Thoughts on the Public Debt
Jude Wanniski
April 25, 1997

 

Supply-Side Economics Lesson No. 20

[Since I met Minister Louis Farrakhan last year, he has been deeply interested in understanding supply-side economics and has been following our lessons. I was in Chicago last week to address the Chicago Financial Analysts Society and the Commonwealth Club. At a dinner with Min. Farrakhan at the Nation of Islam's National House, he asked me to explain how he should think about public debt and I told him I would respond in writing.]

Memo To: Louis Farrakhan
From: Jude Wanniski
Re: Thoughts on the Public Debt

Think of the budget deficit as the equivalent of a rider on a horse, the horse being the economy. The rider is now $100,000,000,000 [100 billion] and the horse is $6,000,000,000,000 [6,000 billion]. The rider is l/60th of the size of the horse. Does it make any sense to starve the horse in order to reduce the size of the deficit? If we would increase tax rates calculated to raise $100 billion, we could say the deficit would be reduced to zero. But what would this do to the horse? The horse would continue running but at a much weakened pace. Translate this to the economy and the slow pace would show up in a higher unemployment rate. Revenues would decline and the costs of supporting the needy would rise. The deficit would be back, but now on the back of a smaller horse.

One of the real confusions perpetrated by the Establishment, which trains almost 100% of our Ph.D. economists and furnishes almost as high a percentage of our financial writers, is that our national debt was caused by Ronald Reagan increasing spending and cutting tax rates simultaneously. The actual original cause of the deficit was in the decision to leave the gold standard, a decision begun in the Lyndon Johnson administration and completed in the Nixon administration. The devaluation of the dollar relative to gold caused a monetary inflation, all prices rising, including wages — the price of labor. By driving wages and capital into the higher tax brackets and by leaving both unprotected against inflation, the only beneficiaries of the inflation were debtors. The biggest debtor, of course, was and is the federal government. If Reagan had not arrived to reduce the tax rates that had been swollen by this great inflation, the tax rates would have crushed out all economic activity. The biggest cost of going off gold and the resulting inflation was that the entire debt of the United States had to be refinanced at ever higher interest rates. The cost of debt service today is now almost three times the size of the entire U.S. budget in 1967, when LBJ closed the London gold pool and started us on the skids. That was the last time we were prepared to exchange gold from our monetary reserves for the surplus dollars the Fed was printing. When Nixon doubled the capital gains tax in 1969, he magnified and compounded the error on the advice of his Keynesian economic advisors. The economy weakened, and when Nixon tried to strengthen it by getting the Federal Reserve to print more money, the resulting financial turmoil led him in August 1971 to officially close the Treasury's "gold window." The dollar price of gold quickly doubled and the inflation of the 1970s was underway. The government debt today, in terms of the amount of gold owed by each citizen, is considerably lower than it was in 1945, at the end of WWIL Our government essentially cheated its creditors — its own people and foreign governments that held our bonds, by paying off its debts with dollars worth one-tenth as much in gold today as in 1971. The "horse" is smaller than it was in 1971, but so is the rider. The idea that our economy is now better than ever is a fiction built upon statistical inflation.

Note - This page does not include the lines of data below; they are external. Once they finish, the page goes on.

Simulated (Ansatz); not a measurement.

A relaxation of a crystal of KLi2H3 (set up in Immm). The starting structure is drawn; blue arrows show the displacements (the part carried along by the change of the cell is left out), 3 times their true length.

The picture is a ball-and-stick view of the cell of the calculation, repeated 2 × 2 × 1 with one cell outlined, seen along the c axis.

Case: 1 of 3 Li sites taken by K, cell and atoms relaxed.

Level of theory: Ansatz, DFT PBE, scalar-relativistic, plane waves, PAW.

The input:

I'm still hoping you will find time to read The Way the World Works. I watched the tape of your St. Louis speech last September and found that you were making fun of the idea that cutting tax rates can balance the budget. Remember you asking me about "dynamic analysis"? I explained with ice cream cones. If you 10 sell cones @ $1 and have revenues of $10, static analysis says if you raise the price to $1000 per cone, you will have $10,000 in revenues. That is another way of describing the law of diminishing returns. Ice-cream vendors sell for $1 because they find that at $1.05 per cone they lose money, as they also do at 95 cents. As tax rates rise on productive people in order to finance the costs of giving people goods and services they should be buying for themselves, production declines and the use of publicly-financed free goods expands. The government can reduce the deficit by cutting out free goods, forcing people to fend for themselves. It does this best by putting pressure on Congress to trim out the lowest priority public goods. This does not work as well as it might, if the stronger have more power than the weaker. Or the government can identify those tax rates which are beyond the point of diminishing returns, which means the increase in after-tax production will cause more capital to form and more goods to be produced. This doesn't work as well as it might when the Big Guys control the government, as they will tend to choose to reduce tax rates that benefit them the most and have the least beneficial effects on the masses who would like to work, but cannot afford to work at such low after-tax incomes.

When you hear about the "Laffer Curve," you need only think of the law of diminishing returns. I named the Curve after Art Laffer in the  course of writing my book. I'd watched him draw the curve on a paper cocktail napkin at the Two Continents lounge in the Hotel Washington, across from the Treasury building. This was in early December 1974. Laffer was trying to get Dick Cheney to understand the concept, that there are always two tax rates that will produce the same revenues. If you tax zero percent of income, you get zero revenue, and if you tax 100% of income, you get no revenue, as people will not work for nothing. In between those two extremes, zero and 100%, there is always a rate that will produce optimum revenues. In order to determine the rate, Congress would have to engage in "dynamic analysis." But our government has adopted a requirement that forces it to do only "static analysis." (By the way, I coined the terms "dynamic" and "static" analysis to fit the needs of the Laffer Curve.) Congress continues to engage in this pathetic practice, as if it were under the spell of an evil witch.

That evil witch is the Economic Establishment that dominates thinking in both political parties. The Establishment exists to resist change, to avoid risk. In the several years leading up to Republican control of the House in 1994, House Republicans especially were furious with Democrats for insisting that when a tax rate is cut in half, revenues are cut in half. As soon as the Republicans got control, they themselves forswore dynamic analysis and insisted on spending cuts to balance the budget. Newt Gingrich, the revolutionary and champion of dynamic analysis while on the way up, threw aside dynamic analysis when he got to the top. Precisely the same thing had happened when Reagan was elected, when David Stockman teamed up with Dick Darman and outside Establishmentarians, including Alan Greenspan, to postpone the tax cuts in order to balance the budget. But that's another story.